Ford Guy replaced the driver door glass for me... it turns out that the steel frame that supports the bottom of the window glass was broken some time ago, and poorly repaired.  That could explain why the driver side glass was broken when I got the car in 2011!  The frame has been replaced with a reproduction, and the window works fine.

Nell is running and looking great!  I'm digging the increased leg room, and the improved stereo.  My t-bird club was featured at a cruise night yesterday, and my wife graciously agreed to accompany me.  It was a great time, and Nell got plenty of compliments.

Looking sharp!
One of the cars that showed up with my club looked really familiar... a Peacock Blue '56 with a supercharger, 4-speed, and lots of speed equipment...
A blown, blue '56... where have I seen this before!
Then it dawned on me... I saw it at last year's west coast y-block shootout!


This was one very fast car!  I had a great time talking to the owner and discussing the modifications he had made.  He is a tall guy, and he also modified his seat to provide a few more inches of legroom!  I guess I'm not so unique after all.

Tomorrow I'm looking forward to driving a friend to my local t-bird club meeting, and then maybe sampling a few local micro-brews with him.  Life is good!

Sunday, August 10, 2014

Seeking Legroom

To what lengths will early bird owners go in order to get reasonable legroom?

As I mentioned in a previous post, these cars are rather infamous for their 'foreshortened' cockpit.  Most people 6ft or taller complain about the lack of adequate legroom, especially on the driver side.  The overly large steering wheel and the pedal placement combine to seriously degrade comfort for drivers of greater than average height and girth!  My XL son can get in the car and drive it, but the awkward right leg position causes his foot to go numb in about 20 minutes!

Why did Ford design a car with such short legroom?  Were people shorter in the '50's?  Was the t-bird intended, as often stated by Corvette owners, as a "woman's car"?  I suspect that the real answer has to do with the combined complexity of the power seat and the convertible top.

The power seat was clearly a marketing imperative, cementing the image of the Thunderbird as a 'personal luxury car', but  designing the power mechanism for such a low seat was quite an engineering challenge!  So much so that the designers may not have had time to finish the design of the lower-cost manual seat adjuster... manual seats weren't available until the 1956 model year!   The raise/lower seat mechanism requires a crossbar and motor mechanism immediately behind the seat, limiting how far back the seat rails can be placed.  Here's a pic of the bottom of the seat removd from the car.  The front of the seat is on the bottom, and the motors have been disconnected.

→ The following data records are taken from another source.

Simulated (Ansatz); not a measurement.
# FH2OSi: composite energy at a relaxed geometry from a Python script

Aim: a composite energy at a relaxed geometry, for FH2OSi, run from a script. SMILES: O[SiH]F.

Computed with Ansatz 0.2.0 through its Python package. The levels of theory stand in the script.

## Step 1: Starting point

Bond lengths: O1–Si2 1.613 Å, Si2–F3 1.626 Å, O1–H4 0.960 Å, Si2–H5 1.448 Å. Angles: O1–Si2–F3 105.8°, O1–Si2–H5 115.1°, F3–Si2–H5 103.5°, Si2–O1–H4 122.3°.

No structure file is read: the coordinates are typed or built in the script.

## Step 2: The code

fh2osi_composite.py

The hideaway soft top was also quite an engineering challenge.  I've helped a fellow club member put  his top up in the rain, and later stow it.  First we had to undo all the latches, release the toggles, unzip the rear window, carefully fold the top flat on the rear deck, then rotate it up vertical on the spring-loaded 'swing-arm' and carefully drop it down into its stowage location behind the seat.  It definitely takes two people to do this safely, and in the right order... on pain of damaging something.  The seat must be adjusted fully forward on the rails before the top can be swung down behind the seat.  And, of course, the rearward motion of the seat must be limited or it might also damage the convertible top when stowed.

Since Nell doesn't have a soft top, I am really not concerned about maintaining room for one behind the seat.  I have been eager to improve the legroom situation on this car for years, and have been looking for a complete manual seat adjustment mechanism from a '56 or '57 that might allow greater rearward motion than the power mechanism.   Since these have turned out to be very scarce and pricy, I finally came to realize that the only reasonable approach is to fabricate new, non-adjustable seat brackets that would completely replace the power seat mechanism.  Since these brackets would be designed as "drop-in" replacements for the original mechanism, the car could easily be returned to stock.

Well, at the last Harbor Freight sale, I picked up an inexpensive flux-wire welder.  I've been wanting to refresh my high school welding skills anyway.  Another trip to the local industrial metal supply house for two 2" x 1/8" bars and some 1" square tubing, a free weekend, and I'm ready to start this project!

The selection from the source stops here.